“People who migrant to this country seeking asylum, seeking refuge, or a shot at the American dream, all deserve to be treated with dignity and humanity,” said Padilla, who also made history last year as California’s first Latino U.S. senator. “Now, unfortunately, our laws and our courts don’t always do that.” He noted examples in U.S. law that use outdated terminology like “illegal aliens” to describe undocumented people.
“But let’s be clear: No person is an alien, and no one can be illegal,” he said. Like immigrant rights advocates noted following her historic nomination last month, “Judge Jackson has consistently acknowledged the humanity of immigrants by declining to refer to them as ‘aliens’ or ‘illegals.’” Padilla said that when not directly quoting statute or precedent, her district court opinions have used “undocumented” and “noncitizen.”
“I hope that was a conscious choice,” he continued. “The language we use and the language our courts use to describe people—whether immigrants, the formerly incarcerated, individuals who identify as LGBTQ or other historically marginalized people—really matters a great deal.”
“As I mentioned earlier in this hearing, judges are the only branch of government who required to write our opinions, to explain our decisions, and I have long believed, in that capacity, that our clarity and language matters,” Judge Jackson responded. “We’re explaining the law to people, and people read and understand what the law is, what the rule of law is in this country, through the opinions of judges. So they do matter.”
Padilla noted attempts to update terminology relating to immigrants and immigration, including in U.S. law and within government agencies.

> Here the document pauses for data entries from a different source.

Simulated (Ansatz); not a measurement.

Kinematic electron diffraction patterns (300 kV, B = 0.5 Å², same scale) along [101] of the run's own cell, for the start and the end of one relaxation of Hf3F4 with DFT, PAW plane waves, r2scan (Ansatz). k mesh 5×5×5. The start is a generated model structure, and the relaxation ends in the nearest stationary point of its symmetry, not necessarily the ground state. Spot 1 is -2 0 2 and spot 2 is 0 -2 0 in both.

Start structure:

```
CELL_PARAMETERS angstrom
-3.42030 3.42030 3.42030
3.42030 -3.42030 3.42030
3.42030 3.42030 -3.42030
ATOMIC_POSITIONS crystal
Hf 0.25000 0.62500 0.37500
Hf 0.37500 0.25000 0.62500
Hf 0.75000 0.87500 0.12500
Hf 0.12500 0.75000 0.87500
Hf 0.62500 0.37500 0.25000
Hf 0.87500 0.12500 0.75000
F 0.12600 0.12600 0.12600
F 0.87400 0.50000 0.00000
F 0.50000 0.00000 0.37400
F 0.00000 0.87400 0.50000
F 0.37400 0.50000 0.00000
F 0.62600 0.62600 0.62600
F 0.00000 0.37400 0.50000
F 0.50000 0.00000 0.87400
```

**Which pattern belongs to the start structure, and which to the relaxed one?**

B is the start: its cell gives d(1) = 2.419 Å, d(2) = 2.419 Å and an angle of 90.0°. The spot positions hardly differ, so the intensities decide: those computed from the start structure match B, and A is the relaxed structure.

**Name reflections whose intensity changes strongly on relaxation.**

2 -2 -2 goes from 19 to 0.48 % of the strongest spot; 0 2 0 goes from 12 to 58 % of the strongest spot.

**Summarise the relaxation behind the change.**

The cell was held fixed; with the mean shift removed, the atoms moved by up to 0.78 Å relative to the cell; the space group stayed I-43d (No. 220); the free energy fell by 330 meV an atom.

Included in the immigration plan that President Biden proposed last year is a provision striking “alien” from immigration law, and replacing it with “noncitizen.” Guidance from the administration also orders the nation’s two immigration enforcement agencies to no longer use “illegal alien.” Last fall, the Library of Congress announced that it had begun the process of striking the dehumanizing terms “aliens” and “illegal aliens” as cataloging subject headings, to be replaced with “noncitizens.”